We recently published a post about the dramatic decline in U.S. fire deaths over the past century. A reader named Tricia Hurlbutt writes in with a related challenge:

I work for the National Fallen Firefighters Foundation, and after years of honoring firefighters who died, our executive director decided to try to change some of the basic cultural problems that are getting our guys killed. We now run a national line-of-duty death prevention program, Everyone Goes Home, and while we are making headway in some areas, we still can’t get firefighters (or their officers) to wear their seat belts.
We have been working on this issue for years, and manufacturers even install alarm systems, but entire fire departments circumvent these by ‘pre-buckling’ before they get in. It’s really a cultural thing … they don’t ‘look cool’ or they are not ‘real firefighters’ if they ride to an incident buckled in. This summer, two chiefs riding together, both unbuckled, died in an apparatus rollover in southwestern Virginia.
We could save a lot of lives if we could figure out exactly what would incentivize firefighters to comply with what are usually mandatory sea tbelt policies. Any ideas?

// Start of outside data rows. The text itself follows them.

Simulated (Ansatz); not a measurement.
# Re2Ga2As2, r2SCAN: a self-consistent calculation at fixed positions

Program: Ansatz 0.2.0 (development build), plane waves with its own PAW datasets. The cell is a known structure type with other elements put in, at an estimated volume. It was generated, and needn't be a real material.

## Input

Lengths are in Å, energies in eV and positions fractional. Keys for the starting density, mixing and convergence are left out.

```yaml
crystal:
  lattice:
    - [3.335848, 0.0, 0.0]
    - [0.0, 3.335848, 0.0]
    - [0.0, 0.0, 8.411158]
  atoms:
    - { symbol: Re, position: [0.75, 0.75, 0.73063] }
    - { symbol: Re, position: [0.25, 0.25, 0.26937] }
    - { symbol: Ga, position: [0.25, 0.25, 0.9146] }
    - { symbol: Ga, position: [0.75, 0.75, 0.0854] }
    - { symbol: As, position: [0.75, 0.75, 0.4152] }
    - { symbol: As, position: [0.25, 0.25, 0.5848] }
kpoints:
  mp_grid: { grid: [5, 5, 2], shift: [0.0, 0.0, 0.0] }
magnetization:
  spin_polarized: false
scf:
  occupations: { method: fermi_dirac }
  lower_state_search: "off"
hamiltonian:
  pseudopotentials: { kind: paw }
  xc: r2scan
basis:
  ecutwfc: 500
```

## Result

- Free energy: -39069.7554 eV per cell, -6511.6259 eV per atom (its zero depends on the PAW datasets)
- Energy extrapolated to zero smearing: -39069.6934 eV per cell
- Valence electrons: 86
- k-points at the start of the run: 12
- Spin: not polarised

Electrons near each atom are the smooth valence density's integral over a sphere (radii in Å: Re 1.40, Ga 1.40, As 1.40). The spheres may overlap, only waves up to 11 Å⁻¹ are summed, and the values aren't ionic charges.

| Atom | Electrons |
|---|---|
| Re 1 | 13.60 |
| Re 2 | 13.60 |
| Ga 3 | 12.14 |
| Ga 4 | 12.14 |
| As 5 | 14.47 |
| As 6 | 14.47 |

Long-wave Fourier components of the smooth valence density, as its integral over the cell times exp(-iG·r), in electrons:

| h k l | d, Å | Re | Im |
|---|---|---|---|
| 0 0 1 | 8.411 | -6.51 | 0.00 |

It’s an interesting problem. Makes me think of NYC cops (or cops anywhere, I guess), who spend their shifts enforcing all kinds of laws that, on their personal time, a fraction of them routinely break.
Seat-belt compliance is a strange puzzle. Even though it would seem to be plainly in one’s overall self-interest to wear it, widespread adoption was very hard to come by. As we wrote in SuperFreakonomics:

Congress began setting federal safety standards in the mid- 1960s, but even fifteen years later, seat belt use was laughably low: just 11 percent. Over time, the numbers crept upward, thanks to a variety of nudges: the threat of a traffic ticket; expansive public-awareness campaigns; annoying beeps and flashing dashboard lights if the belt wasn’t buckled; and, eventually, a societal acceptance that wearing a seat belt wasn’t an insult to anyone’s driving ability. Seat-belt use rose to 21 percent by the mid-1980s, 49 percent by 1990, 61 percent by the mid- 1990s, and today it is over 80 percent. That’s a big reason the per-mile auto fatality rate has fallen so much in the United States. Seat belts reduce the risk of death by as much as 70 percent; since 1975 they have saved roughly 250,000 lives.

So: what ideas do you have to help Tricia help save a few firefighters’ lives?